With community sing-alongs and a swishing rainbow dress, the South Suburban Family Shelter kickoff event for Domestic Violence Awareness Month looked a bit different this year than its previous incarnation.
For years, Homewood-based SSFS has hosted a candlelight vigil near the beginning of DV awareness month, a solemn event with emotional speakers and recitations of serious statistics.
The revamped 2019 program, called Be the Change Celebration, still included the ever-present moment of silence to honor those who lost their lives due to domestic violence. However, the tone of the brief event at Marie Irwin Park in Homewood was upbeat and focused on positive action.
Throughout the event, Ahren Hawkin from Melody Mart led a community ukulele band, and motivational speaker Gina Bell cast a spell of positivity over the crowd.
“I’m excited about the new format this year,” said Kerry Hill, SSFS’s manager for community education and outreach. “I really like the shift to empowerment.”
The program opened with a sing-along of “Stronger” by Kelly Clarkson, led by Hawkin and the ukulele band.
Then the crowd heard from a woman named Angela, a mother of five who benefitted from SSFS’s Sanctuary program. Sanctuary services assist people who want to leave situations of domestic violence.
“I don’t know where I would be if it wasn’t for this organization. It got bad; I had no peace,” said Angela, holding her youngest daughter on her hip. “Do whatever you can to support this organization. We need this, our families need this, our girls need this.”
After Angela received a rousing round of applause, SSFS Executive Director Jennifer Gabrenya welcomed Bell to the stage. Bell is a motivational speaker and women’s empowerment coach from Dyer, Ind.
When she took the stage, Bell told the crowd that night was the first time she ever spoke publicly about her own experience with domestic violence. She did so briefly, and then transitioned into her program where she encouraged members of the audience to spread positivity.
Everyone has an inner light, Bell said, though most people don’t want to show it. To represent this, Bell, who was dressed all in black, put on a big fluffy skirt made from a rainbow of tulle layers.
“Think about the light inside all of us,” she said. “You have the ability to shine your light out into the community.”

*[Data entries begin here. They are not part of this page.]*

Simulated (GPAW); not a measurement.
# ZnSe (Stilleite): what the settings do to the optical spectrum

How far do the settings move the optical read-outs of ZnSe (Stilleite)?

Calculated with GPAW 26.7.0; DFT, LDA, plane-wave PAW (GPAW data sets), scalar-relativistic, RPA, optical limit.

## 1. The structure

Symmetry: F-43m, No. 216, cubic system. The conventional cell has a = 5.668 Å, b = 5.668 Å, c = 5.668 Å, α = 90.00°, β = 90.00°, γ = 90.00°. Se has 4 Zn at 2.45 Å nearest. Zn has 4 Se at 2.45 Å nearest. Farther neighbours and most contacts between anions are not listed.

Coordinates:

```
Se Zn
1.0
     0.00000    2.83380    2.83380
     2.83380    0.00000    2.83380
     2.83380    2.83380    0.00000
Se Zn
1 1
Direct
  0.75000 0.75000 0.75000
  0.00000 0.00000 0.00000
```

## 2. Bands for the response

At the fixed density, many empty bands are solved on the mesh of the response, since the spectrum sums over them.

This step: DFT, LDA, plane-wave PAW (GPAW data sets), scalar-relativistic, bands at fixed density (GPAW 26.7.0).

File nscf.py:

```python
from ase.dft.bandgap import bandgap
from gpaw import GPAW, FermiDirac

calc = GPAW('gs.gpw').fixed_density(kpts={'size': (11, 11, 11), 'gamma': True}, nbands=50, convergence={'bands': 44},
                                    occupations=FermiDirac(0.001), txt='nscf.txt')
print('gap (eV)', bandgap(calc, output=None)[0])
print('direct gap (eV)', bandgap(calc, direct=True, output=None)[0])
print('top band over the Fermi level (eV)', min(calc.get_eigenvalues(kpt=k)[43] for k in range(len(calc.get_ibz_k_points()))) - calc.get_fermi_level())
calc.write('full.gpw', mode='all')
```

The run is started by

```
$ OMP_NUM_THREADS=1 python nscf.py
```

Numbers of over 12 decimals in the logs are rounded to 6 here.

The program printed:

Bell led the audience through a participatory cheer of sorts, where they recited the words, “Star light, star bright, first star I see tonight. I wish I may, I wish I might, have the wish I wish tonight.”
The quick presentation brought smiles to faces in the crowd. Then Gabrenya invited attendees to visit the resource table to get information, along with a Be the Change suggestions card and a purple light bulb to “Shine a light on domestic violence.”
The ukulele band closed the program with a sing-along performance of “Perfect” by Pink.